Quotes from The Vision Machine
Sullivan: "The germ is the real thing; the seat of identity. Within its delicate mechanism lies the will to power: the function of which is to seek and eventually to find its full expression in form."
Arnheim: "The structural theme must be conceived of dynamically, as a pattern of forces, not an arrangement of static shapes"
Frazer: "'Imaginative use' in our case means using the computer...to compress evolutionary space and time so that complexity and emergent architectural form are able to develop."..."Life indeed exists on the edge of chaos, and this is the point of departure for our new model of architecture." ..."It is further recommended that the concept is process-driven; that is, by form generating rules which consist not of components, but of processes."

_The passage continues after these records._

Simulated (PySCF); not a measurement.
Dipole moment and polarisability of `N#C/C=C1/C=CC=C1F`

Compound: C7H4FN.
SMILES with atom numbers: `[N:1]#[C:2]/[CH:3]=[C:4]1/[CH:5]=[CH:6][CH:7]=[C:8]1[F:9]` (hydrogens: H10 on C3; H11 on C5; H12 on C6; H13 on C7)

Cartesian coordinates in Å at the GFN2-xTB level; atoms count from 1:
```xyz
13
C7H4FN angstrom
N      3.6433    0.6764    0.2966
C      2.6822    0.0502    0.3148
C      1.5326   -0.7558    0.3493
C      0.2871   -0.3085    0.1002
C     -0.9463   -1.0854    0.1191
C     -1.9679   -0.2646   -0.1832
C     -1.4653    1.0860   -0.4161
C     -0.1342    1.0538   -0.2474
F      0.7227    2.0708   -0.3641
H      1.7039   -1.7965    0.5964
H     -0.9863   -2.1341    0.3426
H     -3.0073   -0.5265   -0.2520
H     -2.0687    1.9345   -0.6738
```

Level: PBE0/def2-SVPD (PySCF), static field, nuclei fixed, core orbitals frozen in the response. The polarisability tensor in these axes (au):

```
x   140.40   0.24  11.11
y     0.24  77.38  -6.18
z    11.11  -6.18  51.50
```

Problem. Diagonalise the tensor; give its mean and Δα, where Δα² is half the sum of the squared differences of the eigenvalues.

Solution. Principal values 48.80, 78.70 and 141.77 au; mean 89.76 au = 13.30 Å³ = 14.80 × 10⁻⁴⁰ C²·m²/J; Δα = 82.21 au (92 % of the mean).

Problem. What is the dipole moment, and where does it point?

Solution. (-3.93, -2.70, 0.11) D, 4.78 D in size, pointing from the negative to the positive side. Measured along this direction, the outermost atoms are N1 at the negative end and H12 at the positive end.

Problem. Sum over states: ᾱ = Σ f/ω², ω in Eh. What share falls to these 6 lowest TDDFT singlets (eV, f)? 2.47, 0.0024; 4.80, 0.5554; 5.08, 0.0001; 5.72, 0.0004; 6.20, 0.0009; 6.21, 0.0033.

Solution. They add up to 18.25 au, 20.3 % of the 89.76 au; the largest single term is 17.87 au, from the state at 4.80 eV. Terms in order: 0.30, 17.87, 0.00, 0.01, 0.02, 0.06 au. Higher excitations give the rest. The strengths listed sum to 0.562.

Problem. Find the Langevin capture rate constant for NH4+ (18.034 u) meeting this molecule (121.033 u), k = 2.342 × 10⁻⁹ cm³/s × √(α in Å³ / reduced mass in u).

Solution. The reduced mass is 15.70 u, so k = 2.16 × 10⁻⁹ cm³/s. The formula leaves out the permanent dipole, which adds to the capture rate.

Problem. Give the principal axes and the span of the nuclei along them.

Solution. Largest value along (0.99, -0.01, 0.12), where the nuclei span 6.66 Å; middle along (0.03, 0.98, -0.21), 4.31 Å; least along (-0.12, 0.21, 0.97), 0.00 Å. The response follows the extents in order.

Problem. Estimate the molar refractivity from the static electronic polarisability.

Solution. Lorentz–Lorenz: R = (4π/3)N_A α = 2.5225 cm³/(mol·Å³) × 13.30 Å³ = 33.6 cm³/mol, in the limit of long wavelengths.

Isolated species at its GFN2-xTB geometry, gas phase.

Bohm: "Whenever we find a theoretical reason for something, we are exemplifying the notion of ratio, implying that as various aspects are related in our idea, so are they related in the thing that the idea is about."
Paglia: "Capitalism, gaudy and greedy, has been inherent in western aesthetics from ancient Egypt on. It is the mysticism and glamour of things, which take on a personality of their own. As an economic system, it is in the Darwinian line of Sade, not Rousseau."
Thompson: "Morphology is not only a study of material things and of the forms of material things, but has its dynamical aspect...in terms of force, of the operations of energy...available energy was the main object at stake in the struggle for existence and the evolution of the world."
Reading: "The aesthetics of the banal imitation of some motif of fractal geometry is simply missing half the picture! Aristotle implied that the proper investigation required was one of telos, of form being the result to the process that engendered it" (av: the media being about itself: Fellinis' 8 1/2 is a simple example)
Hegel: "The sublime in general is the attempt to express the infinite, without finding in the sphere of phenomena an object which proves to be adequate for this representation."
Hopkins: "The power of the film image to (mis)represent the material and social world lies...in its ability to blur the boundaries of space and time, reproduction and simulation, reality and fantasy, and to obscure the traces of its own ideologically based production."
Russell: "- the concept of dream time, for example, which is a fundamental part of the way an Australian Aboriginal sees life, or the apparent phenomenon of extra sensory perception - have been subordinated in Western culture because they couldn't be perceived by ordinary logic and measure."
Nietszche: "This is the Apollonian state of dreams in which the world of the day becomes veiled, and a new world, clearer, more understandable, more moving than the everyday world and yet more shadowy, presents itself to our eyes in continual rebirth."
Bergson: "How should it be otherwise, if psychology has for its object the study of the human mind working for practical utility, and if metaphysics is but the same mind striving to transcend the conditions of useful action to come back to itself as to a pure creative energy?"
Burke: "If the pain and terror are so modified as not to be actually noxious; if the pain is not carried to violence, and the terror is not conversant about the present destruction of the person, as those emotions clear the parts, whether fine, or gross, of a dangerous or troublesome encumbrance, they are capable of producing delight; not pleasure, but a sort of delightful horror, a sort of tranquillity tinged with terror; which as it belongs to self-preservation is one of the strongest of all the passions. Its object is the sublime."
Hooker: "Painting lost its traditional audience and had its representational function usurped by photography. In response, painting, like philosophy, developed a characteristically inward-looking Modernist tendency, but did so as a reaction to the material pressures which directly affected it."
Hanes: "Jesus was an architect previous to his career as a prophet."
Lechte: "What is fundamental to myth, is not the original creation, but in the telling of it. In short, the interest in the myth is not so much in its previously established narrative content, but in the improvisations that take place in the light of indications (often very elementary) established by that content. Myths, then, are like the grammar of a language: what they are in themselves is less important than what they enable to be accomplished".
Taaffe: "beauty can only be the outcome of our aspirations for sublimity"..."The art isn't in what you're seeing- it's what's been awakened inside of you."
Nietzsche: "Almost everything we call 'higher culture' is based on the spiritualization of cruelty."